BlazingDB / blazingsql

BlazingSQL is a lightweight, GPU accelerated, SQL engine for Python. Built on RAPIDS cuDF.
https://blazingsql.com
Apache License 2.0
1.93k stars 183 forks source link

[BUG] Create table with Partitioned Columns returns empty Dataframe #1384

Open mlahir1 opened 3 years ago

mlahir1 commented 3 years ago

I am running into a following issue reading partitioned data from local disk. it reads am empty data frame. it is able to resolve the file paths very fine. but drops all the data. if you can see, it is even picking up all the columns and dtypes. i have read the file with cudf.rea_orc and there is data present in this files.

>>> bc.create_table('repl_order_table','/root/repl_order/', file_format='orc', get_metadata=False,
               partitions = {'code':['ABC'], 'dt':['2020-03-01]']},
                        partitions_schema = [('code','string'),('dt','date')])
>>> bc.tables['repl_order_table'].files
[b'/root/repl_order/code=ABC/dt=2020-03-03/000219_0']
>>> bc.sql('select * from repl_order_table')
Refer image attached.
>>> bc.sql('select * from repl_order_table').compute()
Refer image attached.

image

Christian8491 commented 3 years ago

@mlahir1 I noted you used partitions = {'code':['ABC'], 'dt':['2020-03-01]']} Could you please try again using the single quote char' at the end of the date value? --> 'dt':['2020-03-01'] . So basically it would be partitions = {'code':['ABC'], 'dt':['2020-03-01']} Or is it expected this single quote'char after the ] char ?

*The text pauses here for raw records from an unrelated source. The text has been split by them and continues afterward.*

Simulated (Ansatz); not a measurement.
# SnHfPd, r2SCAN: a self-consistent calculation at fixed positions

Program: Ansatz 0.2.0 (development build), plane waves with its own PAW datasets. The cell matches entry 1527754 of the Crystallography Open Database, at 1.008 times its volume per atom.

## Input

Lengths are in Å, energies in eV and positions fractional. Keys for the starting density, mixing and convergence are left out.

diegodfrf commented 3 years ago

For partitions with date, the partitions_schema is pandas.Timestamp('2020-03-01') with timestamp or date because it expects date in milliseconds and not string.

Also use partitions with dask and CSV/PSV files not load data.

Without Dask it work fine, but with Dask it fails.

For replicate, use 2 dask_workers For use utilityHive export environment var export PYTHONPATH=/<path_blazing>/tests/BlazingSQLTest


from dask.distributed import Client
from blazingsql import BlazingContext
from Utils import utilityHive
import dask_cudf

with_dask = True
ext = 'psv'

dir_data = '/<path_tpch_files>/tpch'
output_path = '/tmp/partitions' #Delete data if necessary

# This utility create partitions
utilityHive.test_hive_partition_data(input="%s/%s_[0-9]*.%s" % (dir_data, "part", ext),
                file_format=ext,
                table_name="part",
                partitions={
                    'p_container': ['JUMBO BAG', 'JUMBO BOX', 'JUMBO CAN', 'JUMBO CASE',
                            'JUMBO DRUM', 'JUMBO JAR', 'JUMBO PACK', 'JUMBO PKG',
                            'LG BAG', 'LG BOX', 'LG CAN', 'LG CASE', 'LG DRUM',
                            'LG JAR', 'LG PACK', 'LG PKG', 'MED BAG', 'MED BOX',
                            'MED CAN', 'MED CASE', 'MED DRUM', 'MED JAR', 'MED PACK',
                            'MED PKG', 'SM BAG', 'SM BOX', 'SM CAN', 'SM CASE',
                            'SM DRUM', 'SM JAR', 'SM PACK', 'SM PKG', 'WRAP BAG',
                            'WRAP BOX', 'WRAP CAN', 'WRAP CASE', 'WRAP DRUM',
                            'WRAP JAR', 'WRAP PACK', 'WRAP PKG']},
                partitions_schema=[('p_container', 'str')],
                output=output_path+"/part",
                num_files=1)
if with_dask:
    dask_sche_addrs = '127.0.0.1:8786'
    enable_progress_bar = True

    client = Client(dask_sche_addrs)
    bc = BlazingContext(dask_client=client)
else:
    bc = BlazingContext()

bc.create_table("part",
        output_path+"/part",
        file_format=ext,
        delimiter="|",
        dtype=[
            "int64",
            "str",
            "str",
            "str",
            "str",
            "int64",
            "str",
            "float32",
            "str"
        ],
        names=[
            "p_partkey",
            "p_name",
            "p_mfgr",
            "p_brand",
            "p_type",
            "p_size",
            "p_container",
            "p_retailprice",
            "p_comment",
        ])

query = """select * from part"""
df1 = bc.sql(query)

if type(df1) is dask_cudf.core.DataFrame:
    print(df1.compute())
else:
    print(df1)
mlahir1 commented 3 years ago

I see a new error now trying to create the table.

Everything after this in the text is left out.